Travelling solo can already be a little nerve-racking, especially when doing it the first time, but it can be even more scary when you are an introvert. While you are excited to see a new place and have these new experiences, it can also be pretty nerve-racking and makes you second guess yourself. Once you arrive to your new destination you feel much better about your decision, but then you come to a new realization – I want to do these things but I feel unsure because I don’t have anyone to go with, now what do I do?
While you may see plenty of people travelling with their friends, that doesn’t mean there aren’t people travelling alone and also looking to meet other people. Most of the time, your best memories may be with someone you met on your travels. Now how to meet and make friends with a random traveler is the important part, and is outlined below.
6 Ways to Make Friends as an Introverted Solo Traveler:
1. Stay in a hostel: by staying at a hostel you will meet other likeminded people who are open to travel and adventures, whether that’s going to museums or hiking on a trail. Most hostels have activities during the week where you can meet other hostel goers and make friends! It can feel scary and nerve racking at first, but usually a friendly extrovert will come up to you and chat. Or if you see someone look nervous too then feel free to go up to them and start some small talk. You never know who you’ll meet on your travels if you don’t try to make yourself get out of your comfort zone.
2. Go on a free walking tour: This is probably one of the best ways to meet new people! Many solo travelers go on walking tours to get the feel of a new place and experience the culture. What is nice about the tours is that you can meet others who are from a bunch of different hostels that you may not have met otherwise. Once I went on a tour in Dublin when I was traveling solo, and I saw another girl sitting very isolated from the group and debated for 10 minutes on whether to go up to her or not. Eventually I did introduce myself to her and we started chatting and exchanged numbers so we could hang out during our stay in the city.
3. Sit in the communal area in your hostel: Several times I sat in the communal area in my hostel and met several people who I needed up having a blast with. My typical move is to sit and read a book at a table, and usually someone might come up to me and chat about the book or I might overhear some one speaking English and I would interject asking where they were from. Usually this has ended up with me grabbing a drink or two with some of my new friends at a local pub, and generally having a good time!
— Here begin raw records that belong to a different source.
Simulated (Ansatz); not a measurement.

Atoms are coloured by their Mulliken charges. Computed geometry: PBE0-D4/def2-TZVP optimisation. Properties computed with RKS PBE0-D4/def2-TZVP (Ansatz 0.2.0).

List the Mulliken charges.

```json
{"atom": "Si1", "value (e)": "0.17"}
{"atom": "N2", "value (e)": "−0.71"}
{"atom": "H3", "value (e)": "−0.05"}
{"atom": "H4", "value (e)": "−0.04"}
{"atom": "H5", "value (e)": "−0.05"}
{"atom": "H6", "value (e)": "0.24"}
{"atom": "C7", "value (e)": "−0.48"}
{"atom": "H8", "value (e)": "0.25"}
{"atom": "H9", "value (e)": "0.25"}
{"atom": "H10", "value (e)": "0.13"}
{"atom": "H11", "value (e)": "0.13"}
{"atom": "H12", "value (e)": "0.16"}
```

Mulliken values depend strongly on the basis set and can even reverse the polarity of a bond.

4. Join a Facebook travel group: Since I moved abroad, I found it a little difficult to make friends outside of my school programme. One of my friends who also moved abroad (to Madrid, as mentioned in my previous post here) told me about Girl Gone International, which is primarily for women who are expats but have been used by women who enjoy travelling and travel a lot. The group also has “sub-groups” based in different major cities, like the Berlin GGI group. If that doesn’t interest you, then there are other groups from “Travel Bucket List” (both genders welcome), “Girls Who Travel”, and “Travel Meet Ups” (sub group of The Solo Female Traveler Network). These can be great resources to meet others, or even to ask your main questions with some primary sources!
5. Go on a bus tour: Now I don’t mean going on those city bus tours that just drive you around a major city. I mean a tour that takes you out to another part of the country and exploring a different side of the country. On a bus tour from Dublin, I sat next to a girl from Quebec and we chatted a bit. I never would have thought to talk to my seat neighbor until she started the conversation with me and we casually talked for a bit. While we didn’t exchange numbers or anything, it was nice to talk to someone for a bit so it didn’t feel so lonely.
6. Go on a bar/pub crawl: This may seem counter-intuitive as going to a bar alone is more or less a society faux pas, but if you can muster the courage to go to the bar crawl that your hostel is hosting or a part of, then you can meet so many people that are in the same situation as you! When I went to a pub crawl in Dublin when I travelled solo, I was really nervous that I wouldn’t meet anyone that I connected with or even find people who were there for the pub crawl. It was so nerve-racking showing up alone, not knowing anyone and not knowing who was a part of the tour. It was until I started walking towards the bar when a group of friends went up to me and said “Wow going to a pub crawl alone, very ballsy!”. While this may not have been a big deal for an extrovert, it felt like the right move for me after hearing that. I am a bold, independent introvert, and just because I can be shy due to being introverted, does not mean that I can’t take risks and be strong.
These are just a few recommendations, and everyone is different so feel free to try one or two of these to see how comfortable you are. The main point is to try to push yourself out of your comfort zone and possibly make a few new friends. You may meet someone similar to you that you wouldn’t have gotten to know until you put yourself out there!